In the past, it seemed that most of my feedback was after-the-fact feedback. Students were already done with their work and the feedback I was giving was no longer meaningful. Since the students had already received a grade on their work they felt that they were done with the assignment and were not willing to dig back into it. The feedback would have been worthwhile if I could have offered it while the students were working, but short of cramming more writing conferences into my already packed class period, I struggled to give the feedback in a timely fashion. Fast forward to 2018 and a little tool (Google Classroom) and her useful friends (private comments, Screencastify and Google Keep). Feedback no longer has to be scribbled in the margins of student work with the hopes that students will read it and do something with it, I can now reach the students while they are working and guide them in their work even if I don’t have the opportunity to speak with them face to face. Providing students with digital feedback as they work creates more personalized learning for students.

Private Comments: Google Classroom has a neat little feature where you can send private comments to individual students. To do this, simply open up the view of student work and click on the individual student. A private comment box will be below their work attachments.
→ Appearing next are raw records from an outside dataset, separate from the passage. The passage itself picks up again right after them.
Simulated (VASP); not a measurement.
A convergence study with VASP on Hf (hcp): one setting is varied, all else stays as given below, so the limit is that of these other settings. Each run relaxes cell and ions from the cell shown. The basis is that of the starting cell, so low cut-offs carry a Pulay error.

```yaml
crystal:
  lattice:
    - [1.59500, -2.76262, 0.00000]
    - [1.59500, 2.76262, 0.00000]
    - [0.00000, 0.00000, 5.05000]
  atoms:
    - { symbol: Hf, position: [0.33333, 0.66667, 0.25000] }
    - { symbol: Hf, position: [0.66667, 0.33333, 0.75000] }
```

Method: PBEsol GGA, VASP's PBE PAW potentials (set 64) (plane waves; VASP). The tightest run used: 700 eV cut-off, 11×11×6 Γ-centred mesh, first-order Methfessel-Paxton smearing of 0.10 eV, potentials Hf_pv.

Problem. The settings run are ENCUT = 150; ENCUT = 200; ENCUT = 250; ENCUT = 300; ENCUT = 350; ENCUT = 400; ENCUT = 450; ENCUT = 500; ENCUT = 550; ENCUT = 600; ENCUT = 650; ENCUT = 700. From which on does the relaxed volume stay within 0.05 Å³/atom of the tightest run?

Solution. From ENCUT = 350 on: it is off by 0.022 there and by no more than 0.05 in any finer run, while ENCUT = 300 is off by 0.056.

Private comment in Google Classroom

The student will get an email notifying them of the comment and when they click the blue reply button, they will be taken directly to the assignment. You can have an entire conversation with the student about their assignment via private comments.

The important thing to remember with this is to create comments while the student is still working and not after they have already turned in the assignment. Once that assignment is turned in, the student counts it as done and any feedback you give will be wasted. With this in mind, it is a good idea to not give students a grade on their work until after they have attended to any feedback.

Private Comments and Video Feedback: Sometimes you really want to dig into the work of a student and just leaving a few sentences is not enough. To do this, I like to use a program like Screencastify in conjunction with the private comment feature. When I want to give more detailed feedback, I open the student’s work, open Screencastify, record my screen and voice while I give feedback and then share the link to the video in the private comments. The student can then access the video and see/hear the feedback while they revisit their work.

Here is an example of how to create this type of feedback:

Once I have created the video, I simply grab the link to the video (which is now housed in my Drive in a folder called “Screencastify”) and place the link in the private comment section for the student.

Google Keep, Screencastify and Private Comments: I am a huge fan of Google Keep and feel like it is the best-kept secret in the Googleverse. I have written a few blog posts about the awesomeness of Keep. Check them out here. If you find that you are giving the same feedback over and over, creating that feedback in Keep notes will help streamline your workflow. You can easily open up the Keep notepad in Docs, Slides and Drawings and copy and paste the feedback from the Keep note into a comment dialog to quickly give feedback. You can even include links to mini-lessons or videos to help the student understand the concept they are struggling with. An even fancier idea is to combine the Google Keep feedback with video feedback. By doing this, you are not only giving them solid and concrete visual feedback via Keep, you are also giving them verbal feedback. I don’t know about you, but it seems like students pay a lot more attention to what I say than to what I write.

No matter how you slice it, Classroom makes it easier for you to give meaningful feedback to your students before they finish an assignment. I’m not going to lie and say that it will save you a ton of time. In fact, once you start using private comments, your email is going to blow up. One of my favorite edtech gurus, Alice Keeler, has written an excellent post on how to manage the private comment workflow and email explosion. Rather than try to recreate her awesomeness, here is the link to her original post: My Respond to Private Comments in Google Classroom Workflow. Her suggestions will help save a lot of headaches and keep you from just deleting your email app and heading for the hills.

Inspire your students to revisit their work. Inspire your students to dig back in and make their work better. Do this by giving them meaningful feedback.

 

 

 

Posted in Google Classroom, Mastering Your Google Drive, Quick Tech Tips

Easily Access Google Classroom Materials in Google Drive

Did you know that the materials you use in Google Classroom are easily accessible right in Google Drive? As soon as you create a class in Classroom, a new folder called “Classroom” magically appears in your Drive. Within that folder you will find subfolders with the name of each class you have created. Any time you create an assignment in Classroom, a corresponding folder with assignment name appears as well. What you will find in those folders will be the work that you have assigned to your students in whatever stage of completion it happens to be on any given day. You will also find any external files (not Google products) or attachments you have used with the different assignments.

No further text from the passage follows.